It is recognised that good health and safety is good business, but some firms may seek to gain a short-term competitive advantage by cutting corners and putting workers and the public at risk.
The balance will shift from October 2012 when, for the first time, those outside of the high-hazard industries who flout H&S laws will pay their fair share of the costs to put things right.
This will provide a further incentive to operate within the law and will help level the playing field between those who comply and those who don’t. Law-abiding businesses will not pay a fee.
Costs will be recovered from the start of the intervention where a material breach has been identified, up to the point where HSE’s assistance in putting matters right – investigating and taking enforcement action – has concluded.
A ‘material breach’ is when, in the opinion of the HSE inspector there has been a contravention of health and safety law that requires them to notify a person in writing of that opinion. That written notification may take the form of a notice of contravention, enforcement notice or prosecution. If a material breach is identified then the Fee for Intervention (FFI) will apply. HSE’s fees are currently £124 per hour.
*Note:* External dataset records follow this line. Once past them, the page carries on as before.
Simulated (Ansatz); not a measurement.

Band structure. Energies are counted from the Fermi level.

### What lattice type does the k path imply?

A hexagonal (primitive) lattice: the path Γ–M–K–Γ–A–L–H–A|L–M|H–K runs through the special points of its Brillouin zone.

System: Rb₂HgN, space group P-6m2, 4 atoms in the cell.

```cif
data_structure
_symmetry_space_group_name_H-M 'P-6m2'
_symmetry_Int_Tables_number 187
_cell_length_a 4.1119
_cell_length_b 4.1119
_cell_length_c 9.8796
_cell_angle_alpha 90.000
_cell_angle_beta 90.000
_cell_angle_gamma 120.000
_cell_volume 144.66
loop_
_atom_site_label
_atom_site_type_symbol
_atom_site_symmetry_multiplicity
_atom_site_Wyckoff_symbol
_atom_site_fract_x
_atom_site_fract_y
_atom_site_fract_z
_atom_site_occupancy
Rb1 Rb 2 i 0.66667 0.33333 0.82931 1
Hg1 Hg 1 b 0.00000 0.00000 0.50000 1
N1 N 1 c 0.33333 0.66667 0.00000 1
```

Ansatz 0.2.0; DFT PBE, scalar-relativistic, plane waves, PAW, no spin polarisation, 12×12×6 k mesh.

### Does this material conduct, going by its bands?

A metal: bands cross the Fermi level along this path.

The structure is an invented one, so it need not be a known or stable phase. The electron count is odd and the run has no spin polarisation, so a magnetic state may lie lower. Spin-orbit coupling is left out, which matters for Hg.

For example, failure to properly display the health and safety law poster in an otherwise well-run firm would normally be dealt with by verbal advice, and costs would not be recovered. However, inadequate guarding of machinery, which could result in significant injury to employees and requires HSE to do more than give verbal advice, would attract a fee.
A number of questions and concerns emerged from the consultation, which took place in summer 2011. Would HSE be looking to make money from the scheme rather than following its priorities? Will FFI harm the constructive relationship between HSE and the businesses it regulates? Is the disputes process sufficiently independent?
We have been happy to address all these points.
The FFI is not a money making exercise for HSE. The scheme will not turn a profit. It is simply about recovering our costs, and making those who break the law, rather than the taxpayer, liable for the cost of putting their failures right.
Concerns about the impact on HSE’s relationships with the businesses it regulates were raised when cost recovery was introduced in the high-hazard industries, but significant problems did not materialise then and we do not expect them to now.
Serious material breaches giving rise to significant risks can occur in any organisation, irrespective of size and regardless of whether they have yet led to injury. The key to cost reduction is being compliant or, putting things right quickly when necessary.
We have published clear guidance on how the scheme will work, including examples of material breaches, and after a year of operation, we will publish a public report setting out how FFI is working in practice.
The underlying issue is one of fairness – those who provoke an HSE intervention should pay the costs. This is not only fair, it’s good business and good for business too.